The costs of failing to address this backlog are higher than you might expect. A study from the Leeds School of Business shows that if our crumbling roads and lackluster public transportation persist, Colorado’s economic growth will dramatically slow, and as early as 2019 — not because we don’t have great business here, but because we’ll have two critical shortages: a lack of talent to fill the jobs that are open, and a lack of adequate infrastructure to allow us to move people and goods around the state. This means our failure to solve the transportation problem is actually one of the greatest economic risks the state faces.
The Colorado Department of Transportation (CDOT) projects that we need $20 billion over the next 20 years to address our infrastructure needs. As the former chair of the state Senate Finance Committee, I know we’re not going to find that money hidden in the couch cushions of the state budget. Instead, we must think big and act boldly so that Colorado is prepared to embrace the future. As governor, I have a plan to support our infrastructure so that getting around Colorado is easy, affordable and safe.

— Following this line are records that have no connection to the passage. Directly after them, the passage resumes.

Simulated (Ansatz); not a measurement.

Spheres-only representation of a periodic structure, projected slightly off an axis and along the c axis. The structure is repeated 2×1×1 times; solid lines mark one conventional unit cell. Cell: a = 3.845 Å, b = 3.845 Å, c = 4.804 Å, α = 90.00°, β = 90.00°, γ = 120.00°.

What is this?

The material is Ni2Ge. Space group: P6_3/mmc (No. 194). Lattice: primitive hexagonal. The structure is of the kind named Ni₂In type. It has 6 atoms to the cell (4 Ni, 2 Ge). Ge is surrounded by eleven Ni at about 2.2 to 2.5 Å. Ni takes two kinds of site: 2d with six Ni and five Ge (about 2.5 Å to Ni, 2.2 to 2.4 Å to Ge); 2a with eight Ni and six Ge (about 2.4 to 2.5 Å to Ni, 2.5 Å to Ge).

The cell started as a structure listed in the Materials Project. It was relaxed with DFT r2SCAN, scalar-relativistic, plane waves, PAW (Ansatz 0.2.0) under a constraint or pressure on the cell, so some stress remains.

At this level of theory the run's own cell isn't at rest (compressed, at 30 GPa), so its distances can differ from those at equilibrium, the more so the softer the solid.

This is why I think we will have to go to the ballot and ask the voters to approve a long-term stable funding source for infrastructure. I am encouraged by the Chamber of Commerce’s leadership in making that happen. But in addition to where we find the revenue, the question is what we do with it.
We know there are critical parts of the state’s infrastructure that are clogged, like sections of I-25 and I-70 that need widening and improvements. We also know that we can’t simply solve this problem by paving our way out of it. You can’t just add one lane every five years and assume that the problem will go away.
We have to think differently about moving people and products around the state, and that means pursuing big ideas like Front Range rail. It also means thinking more creatively and using technology to improve traffic flow. That’s why I’ve been working with technologists to look at ways that we can create linked travel, where you could have an HOV lane in which people use a common application to guide their movement. Estimates from Panasonic are that these systems could make traffic flow 100-400% more efficient, which is more than paving 1-3 new lanes.
It’s also critical that we not only focus these improvements in the congested parts of the Front Range but in all parts of the state. Again, we know this is not just a matter of convenience, it’s a matter of safety. That means we have to work to support local roads that need rumble strips as well as repaving and guard rails so we don’t continue to lose people to auto-related deaths in all parts of the state.
Colorado draws strength from its diverse and distinct regions, but we can only realize the benefits of that strength when we are connected. We must work together to prepare for the future and keep Colorado a state of opportunity for generations to come.